Professors want to see evidence of your own thinking in your essays and papers. Even so, it will be your thoughts in reaction to your sources:
- What was the author really trying to say?
- What parts of them do you agree with?
- What parts of them do you disagree with?
- Did they leave anything out?
- What does an author’s work lead you to say?
It’s wise to not only analyze—take apart for study—the sources, but also to try to combine your own ideas with ideas you found in class and in the sources.
Professors frequently expect you to interpret, make inferences, and otherwise synthesize—bring ideas together to make something new or find a new way of looking at something old. (It might help to think of synthesis as the opposite of analysis.)
Activity: Creative Thinking
Synthesis is a creative act. Are there places, things, activities, or situations that you already use to spark your creativity? Sometimes even simple things can help us be more creative. Take a look at the article 5 Ways to Spark Your Creativity for some tips.

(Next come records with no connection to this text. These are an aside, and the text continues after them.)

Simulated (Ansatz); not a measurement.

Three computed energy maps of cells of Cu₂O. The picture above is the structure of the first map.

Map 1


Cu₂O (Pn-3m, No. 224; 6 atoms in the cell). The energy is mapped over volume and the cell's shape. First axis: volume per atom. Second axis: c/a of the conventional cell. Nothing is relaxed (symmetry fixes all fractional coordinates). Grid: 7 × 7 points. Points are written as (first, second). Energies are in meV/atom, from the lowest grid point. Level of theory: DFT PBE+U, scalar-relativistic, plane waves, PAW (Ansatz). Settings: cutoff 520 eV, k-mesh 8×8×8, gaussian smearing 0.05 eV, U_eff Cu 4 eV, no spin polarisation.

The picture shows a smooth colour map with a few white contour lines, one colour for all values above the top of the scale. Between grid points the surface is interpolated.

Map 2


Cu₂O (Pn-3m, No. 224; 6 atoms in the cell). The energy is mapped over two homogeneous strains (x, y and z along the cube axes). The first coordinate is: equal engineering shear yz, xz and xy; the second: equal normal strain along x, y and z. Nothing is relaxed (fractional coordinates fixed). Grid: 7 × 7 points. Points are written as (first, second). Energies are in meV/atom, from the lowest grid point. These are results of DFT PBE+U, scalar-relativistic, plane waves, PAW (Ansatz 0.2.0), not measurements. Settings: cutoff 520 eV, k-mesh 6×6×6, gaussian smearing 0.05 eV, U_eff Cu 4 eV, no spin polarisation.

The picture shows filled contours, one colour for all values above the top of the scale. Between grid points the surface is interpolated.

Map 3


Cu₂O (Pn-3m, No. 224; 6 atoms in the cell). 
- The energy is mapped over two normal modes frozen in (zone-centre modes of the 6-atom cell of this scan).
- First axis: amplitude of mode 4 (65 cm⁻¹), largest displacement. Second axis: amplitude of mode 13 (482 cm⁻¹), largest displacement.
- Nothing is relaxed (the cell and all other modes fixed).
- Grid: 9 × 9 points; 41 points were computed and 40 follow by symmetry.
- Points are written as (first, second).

The book Thinker Toys, by Michael Michalko, can help you expand your ability to think creatively. The author’s web page contains fun but challenging thinking exercises, including this one that lets you practice making associations between seemingly disparate concepts.
Getting Better at Synthesis
To get an A on essays and papers in many courses, such as literature and history, what you write in reaction to others’ work should use synthesis to create new meaning or show a deeper understanding of what you learned.
To do so, it helps to look for connections and patterns. One way to synthesize when writing an argument essay, paper, or other project is to look for themes among your sources. So try categorizing ideas by topic rather than by source—making associations across sources.
Synthesis can seem difficult, particularly if you are used to analyzing others’ points but not used to making your own. Like most things, however, it gets easier as you get more experienced at it. So don’t be hard on yourself if it seems difficult at first.
Example: Synthesis in an Argument
Imagine that you have to write an argument essay about Woody Allen’s 2011 movie Midnight in Paris. Your topic is “nostalgia,” and the movie is the only source you can use. In the movie, a successful young screenwriter named Gil is visiting Paris with his girlfriend and her parents, who are more politically conservative than he is. Inexplicably, every midnight he time-travels back to the 1920’s Paris, a time period he’s always found fascinating, especially because of the writers and painters—Hemingway, Fitzgerald, Picasso—that he’s now on a first-name basis with. Gil is enchanted and always wants to stay. But every morning, he’s back in real time—feeling out of sync with his girlfriend and her parents.
You’ve tried to come up with a narrower topic, but so far nothing seems right. Suddenly, you start paying more attention to the girlfriend’s parents’ dialogue about politics, which amount to such phrases as “we have to go back to…,” “it was a better time,” “Americans used to be able to…” and “the way it used to be.”
And then it clicks with you that the girlfriend’s parents are like Gil—longing for a different time, whether real or imagined. That kind of idea generation is synthesis.
You decide to write your essay to answer the research question: How is the motivation of Gil’s girlfriend’s parents similar to Gil’s? Your thesis becomes “Despite seeming to be not very much alike, Gil and the parents are similarly motivated, and Woody Allen meant Midnight in Paris‘s message about nostalgia to be applied to all of them.”
Of course, you’ll have to try to convince your readers that your thesis is valid and you may or not be successful—but that’s true with all theses. And your professor will be glad to see the synthesis.
There is a lot more you can learn about creating synthesis in scholarly writing. One place synthesis is usually required is in literature reviews for honors’ theses, master’s theses, and Ph.D. dissertations. In all those cases, literature reviews are intended to contribute more than annotated bibliographies do and to be arguments for the research conducted for the theses or dissertations. If you are writing an honors thesis, master’s thesis, or Ph.D. dissertation, you will find more help with Susan Imel’s Writing a Literature Review.
Activity: Balancing Sources and Synthesis
Here’s a technique to quickly assess whether there is enough of your original thought in your essay or paper, as opposed to information from your sources: Highlight what you have included as quotes, paraphrases, and summaries from your sources. Next, highlight in another color what you have written yourself. Then take a look at the pages and decide whether there is enough you in them.
For the mocked-up pages below, assume that the yellow-highlighted lines were written by the writer and the pink-highlighted lines are quotes, paraphrases, and summaries she pulled from her sources. Which page most demonstrates the writer’s own ideas? See the bottom of the page for the answer.
Source: Joy McGregor. “A Visual Approach: Teaching Synthesis,” School Library Monthly, Volume XXVII, Number 8/May-June 2011.
Answer to Activity: Balancing Sources and Synthesis
The answer to the “Balancing Sources and Synthesis” Activity above is:
The Middle Sample.
The yellow-highlighted sections in The Middle Sample show more contributions from the author than from quotes, paraphrases, and summaries of other sources.